DebraLSchubert said...

I have a similar yet older version of your situation. Fortunately, this particular employee got his hair cut today, and this eased management's concerns.

And Laptop - between you and me, I have just one thing to say: xxxooo...

Rachel said...

It took me just a second...I thought this was an excerpt from Paranormalcy. It was very exciting, let me tell you, until I figured it out. Then it was just funny, in a you're-so-witty-and-I-know-exactly-how-you-feel sort of way.

Kiersten White said...

Carrie--Left and Right for the win, definitely.

Alina--Ha ha ha ha ha...oh yes, we would go on a crime spree together, no doubt.

Rachel--HA! Oh, man...now I totally want to write an IPCA Memo about Evie. Look what you've done.

And everyone else, all of these comments made me laugh. You're wonderful. Dojo owes you all a lot for alleviating my extreme grouchitude.

Liam said...

You guys need to leave Laptop alone! He's clearly trying to defend himself against Dojo (I seem to remember a certain post regarding Dojo's attitude toward a certain electronic family member) and he does not appreciate your snide comments and prejudice against all computer kind--clearly you've been watching The Matrix too many times.

Best Wishes,
Liam
Self-appointed:
Attorney of Laptop
Friend of Laptop
Scheme Partner of Laptop
Etc.

Right.

Jessie Oliveros said...

My favorite part was the cleaning of hazardous bodily waste. Why is poo always funny, even when we are adults?

Lora said...

Love the post!

I am a teacher and I understand that ethical and legal standards require that management not place two bickering tiny employees in a pit and see who comes out alive. :) Also the punishment for attempting to place another tiny employee's head into the repulsively unclean urinal in the boys' restroom does not involve voting anyone off the island.

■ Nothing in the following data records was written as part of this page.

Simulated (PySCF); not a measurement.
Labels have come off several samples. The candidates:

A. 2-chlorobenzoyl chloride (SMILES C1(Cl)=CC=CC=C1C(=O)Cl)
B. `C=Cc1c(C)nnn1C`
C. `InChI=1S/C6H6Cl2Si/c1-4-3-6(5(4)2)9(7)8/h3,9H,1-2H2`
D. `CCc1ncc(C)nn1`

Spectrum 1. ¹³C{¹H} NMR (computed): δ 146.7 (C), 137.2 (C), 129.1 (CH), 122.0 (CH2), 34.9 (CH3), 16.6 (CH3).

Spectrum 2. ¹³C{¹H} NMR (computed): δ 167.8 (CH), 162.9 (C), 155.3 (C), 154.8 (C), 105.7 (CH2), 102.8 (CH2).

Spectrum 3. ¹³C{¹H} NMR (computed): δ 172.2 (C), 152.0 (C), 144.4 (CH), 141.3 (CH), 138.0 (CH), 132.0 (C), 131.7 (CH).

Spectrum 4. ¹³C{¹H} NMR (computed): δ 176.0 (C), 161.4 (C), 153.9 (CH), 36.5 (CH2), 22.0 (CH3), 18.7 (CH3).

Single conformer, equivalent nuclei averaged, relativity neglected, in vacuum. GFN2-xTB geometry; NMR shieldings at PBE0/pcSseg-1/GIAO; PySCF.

Be brave. And remember what terrific material it will be for your writing, provided you ever get enough sleep to take on the dreaded Laptop!

Véro said...

Wow! If it weren't for the fact that your employee is male and mine is female I would swear we have the same employee right down to the blue eyes!

lotusgirl said...

Wow. Laptap's a little paranoid, don't you think? Good luck getting that employee in line. I wonder if some sort of pay incentives would help.